F-22 Raptor

WASHINGTON: A key Air Force focus for the 2023-2027 budget will be “agile combat employment,” and the problem of contested logistics in globalized warfare, says Lt. Gen. David Nahom, service deputy chief of staff for plans and programs.

“As we look forward in our investment, you’re gonna hear us spend a lot of time on we’re calling ‘agile combat employment,’ or ACE: the ability to operate away from establish runways, operate in a manner that makes difficult problems for our adversaries.”

But it’s unclear what ACE will mean as far as equipment and future spending, because the Air Force has yet to fully flesh out the new operational concept for fighting globalized war with Russia and/or China — with Beijing in particular moving to beef up its missile inventories and other capabilities for power projection.
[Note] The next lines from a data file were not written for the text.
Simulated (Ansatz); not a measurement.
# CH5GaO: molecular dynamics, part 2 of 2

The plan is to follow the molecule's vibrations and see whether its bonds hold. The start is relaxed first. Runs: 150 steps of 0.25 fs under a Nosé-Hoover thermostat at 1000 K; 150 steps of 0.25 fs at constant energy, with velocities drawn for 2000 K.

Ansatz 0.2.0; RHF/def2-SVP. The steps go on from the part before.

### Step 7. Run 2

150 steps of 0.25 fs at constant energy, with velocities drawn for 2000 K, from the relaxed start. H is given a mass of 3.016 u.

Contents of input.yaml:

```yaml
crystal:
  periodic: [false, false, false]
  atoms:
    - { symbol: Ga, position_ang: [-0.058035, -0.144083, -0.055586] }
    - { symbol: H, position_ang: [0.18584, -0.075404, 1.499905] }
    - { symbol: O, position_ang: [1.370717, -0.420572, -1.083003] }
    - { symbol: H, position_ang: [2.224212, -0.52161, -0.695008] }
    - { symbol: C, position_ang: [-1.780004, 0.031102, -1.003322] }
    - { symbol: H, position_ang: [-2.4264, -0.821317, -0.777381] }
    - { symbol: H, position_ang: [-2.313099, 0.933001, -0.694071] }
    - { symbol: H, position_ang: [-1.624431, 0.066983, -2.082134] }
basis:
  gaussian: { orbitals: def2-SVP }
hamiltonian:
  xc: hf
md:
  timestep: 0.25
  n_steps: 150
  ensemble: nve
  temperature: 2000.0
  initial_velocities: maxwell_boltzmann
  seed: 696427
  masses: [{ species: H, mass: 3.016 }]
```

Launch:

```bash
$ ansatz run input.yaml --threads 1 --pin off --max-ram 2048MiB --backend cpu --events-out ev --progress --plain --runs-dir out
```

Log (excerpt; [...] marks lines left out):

“We’re just now getting after the concepts of what ‘agile combat employment’ means, and the types of things we’re going to need to ensure that we can operate away from established areas,” Nahom told the annual McAleese conference yesterday. “I think we’re gonna have to have a lot of conversations going into the ’23 cycle.”

Air Force leaders have described ACE as predicated on a ‘hub and spoke’ network of permanent, well-established ‘hubs’ and more remote, austere ‘spokes.’ But that framework idea is based on a number of different, but inter-related, subcomponents.

“Critical infrastructure defense — based defense in other words. How do we defend what we have out there?” Nahom elaborated. “And, certainly, you’ll hear a lot about logistics under attack. Moving logistics will be very difficult in the future, and we’re going to have to make sure that we have the ability to move not just to establish runways, but to small runways and places that may not even have runways.”

The concept is an evolution of what former Air Force Chief of Staff David Goldfein called “agile basing” in his Joint All Domain Operations doctrine paper — and something he made one of his top priorities for future investment.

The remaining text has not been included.